Olivia Moriconi wasn’t sure how she would do at the provincials.
The Pitt Meadows thrower competed in her favourite event, the discus, and also in shot put last Saturday at the B.C. High School Track and Field Championships in Langley. It was the ultimate meet in her high school athletic career – one that has seen her win an impressive scholarship.
But Friday night was the Pitt Meadows prom and dry grad, marking the culmination of 12 years of school, a right of passage, and one of the biggest nights of her life.
She didn’t want to miss out or get short changed on either score.
So she celebrated with her classmates until five in the morning, got three hours sleep, and had one eye closed as the car crossed the Golden Ears Bridge for the big meet.

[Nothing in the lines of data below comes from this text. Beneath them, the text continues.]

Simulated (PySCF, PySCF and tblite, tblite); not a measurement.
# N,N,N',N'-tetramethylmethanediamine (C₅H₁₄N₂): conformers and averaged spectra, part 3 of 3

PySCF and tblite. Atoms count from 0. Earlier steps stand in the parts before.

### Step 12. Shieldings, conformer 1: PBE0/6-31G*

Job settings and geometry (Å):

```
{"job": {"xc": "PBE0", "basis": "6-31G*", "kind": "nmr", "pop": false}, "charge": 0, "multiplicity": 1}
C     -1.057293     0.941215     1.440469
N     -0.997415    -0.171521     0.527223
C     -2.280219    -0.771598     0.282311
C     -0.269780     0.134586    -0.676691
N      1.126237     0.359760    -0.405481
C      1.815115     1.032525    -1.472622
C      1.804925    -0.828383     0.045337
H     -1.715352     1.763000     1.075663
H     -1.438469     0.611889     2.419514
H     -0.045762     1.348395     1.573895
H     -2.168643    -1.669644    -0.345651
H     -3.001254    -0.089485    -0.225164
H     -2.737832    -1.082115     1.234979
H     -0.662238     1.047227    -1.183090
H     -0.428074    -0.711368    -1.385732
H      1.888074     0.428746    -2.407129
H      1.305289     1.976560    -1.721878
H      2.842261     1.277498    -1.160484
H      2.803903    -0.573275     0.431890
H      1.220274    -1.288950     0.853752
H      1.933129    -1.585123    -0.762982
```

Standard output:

“I was so out of it,” she laughs. “But I was able to focus and take first.”
The dominant Moriconi won the discus easily – her throw of 43.31m was more than three meters ahead of the silver medallist. She also took gold in the shot put, with a throw of 12.24m.
The discus throw wasn’t a personal best – last year Moriconi threw 44.24m at the Legion track meet, which is essentially the high school nationals. But it got the job done, and considering the circumstances, it was phenomenal.
Her athletic prowess, combined with a report card that should come out with lots of As and Bs, got Moriconi numerous offers from colleges and universities.
The decision came down to two U.S. schools, both with track teams in the prestigious NCAA. She visited New Mexico State, which was offering a full ride. But she chose Utah State University in Logan, where she will have to pay for her room and board, because it seemed a better fit.
New Mexico was brutally hot to her. Utah was a more intimate campus, surrounded by mountains, and with a climate that is more like home.
“It’s small, and very safe,” she said.
Moriconi has been looking at the throws by her future teammates with the Aggies, and those of other competitors in the NCAA. She sees freshmen throwing 42m, which she could beat already, and seniors going 56m, which is an incredible feat.
But Moriconi knows improvement can come quickly. She went from throwing 36m to the 40m-range in the space of about a month.
And she is getting stronger through training.
“Up until this year, I didn’t do any real weight training – I just did it,” she said. “The strength has definitely helped.”
Pitt track coach Lance Kraus said Moriconi is a natural, and he too can foresee her making huge strides as she trains and competes with the elite athletes of the NCAA. He thinks her choice of school was a good one, and now a long-term commitment to her art, and learning to train toward a performance peak are ways she will see the discus sailing further.
“She will compete for Canada at some point,” he predicts.
He said Moriconi has set school records that should stand for many years.
“She’s really well respected within our team, and she’s humble and doesn’t put herself above anyone.”
Kraus was the one who encouraged her to try track and field back when she was in Grade 8.
“I starting throwing, and I loved it,” she said. “I love the people I’m surrounded by there, whether it’s training or competing.”
She said throwing coach Bradley Graeme has been a great teacher for her, which is necessary in an event like discus – which she prefers to shotput.
“It’s very technical, and very much about the little things,” she said.
Moriconi will study kinesiology, and is interested in working in physical rehabilitation.